I preferred the following:

* A - Turbo
* B - Pass
* C - Shoot

Before changing the defaults, I of course, read the rules for the state finals. It explained that changing the button configurations was optional. I read this as: it is optional for the player to change controls.

The state final was an all-day event. When I showed up to play my first game I explained to the man setting up the station that I needed to change the controls. He responded that it was an optional rule and the coordinators chose to use defaults.

“Optional in this case meant it was up to the tournament coordinators. The “coordinators crushed my chances of winning because I had not learned to use the “default controls.

Although I attempted to play the best I could, with controls I didn’t know, my opponent destroyed me.

Losing this way was demoralizing. I didn’t know how good I was because I couldn’t use my custom controls.

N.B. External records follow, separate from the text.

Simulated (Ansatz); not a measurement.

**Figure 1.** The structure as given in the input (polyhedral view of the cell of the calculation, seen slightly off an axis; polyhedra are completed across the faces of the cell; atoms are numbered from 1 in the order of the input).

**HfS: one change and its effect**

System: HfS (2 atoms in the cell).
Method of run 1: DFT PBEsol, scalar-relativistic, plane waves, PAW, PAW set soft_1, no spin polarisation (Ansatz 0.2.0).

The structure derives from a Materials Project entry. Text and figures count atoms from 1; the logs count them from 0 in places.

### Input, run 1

Since losing, I never change defaults.

From that moment forward, any game that I played, I would only use defaults. I completely ignore control configuration screens. I don’t even open them.

I recently changed from Bash shell to zsh. Upon making the transition I asked my colleagues which themes they use for oh-my-zsh. Sean sent me this screenshot:

sean-screenshot

I was immediately turned off because it didn’t look like a default shell. I already knew zsh, by default, didn’t look like this because I had already installed it and had it working. But, if I had seen this screen first, I would have not installed zsh.

Sean has all kinds of customizations. A status bar at the bottom, a left and right column, and even a quote. When moving to a remote system (through ssh) this type of configuration takes a while to setup. I don’t want to configure a new remote system to be effective. It takes too long.

I have some customization, such as git aliases, but Sean’s setup is ridiculous.

Anywhere I can, I choose vanilla. When presented with options, use the defaults.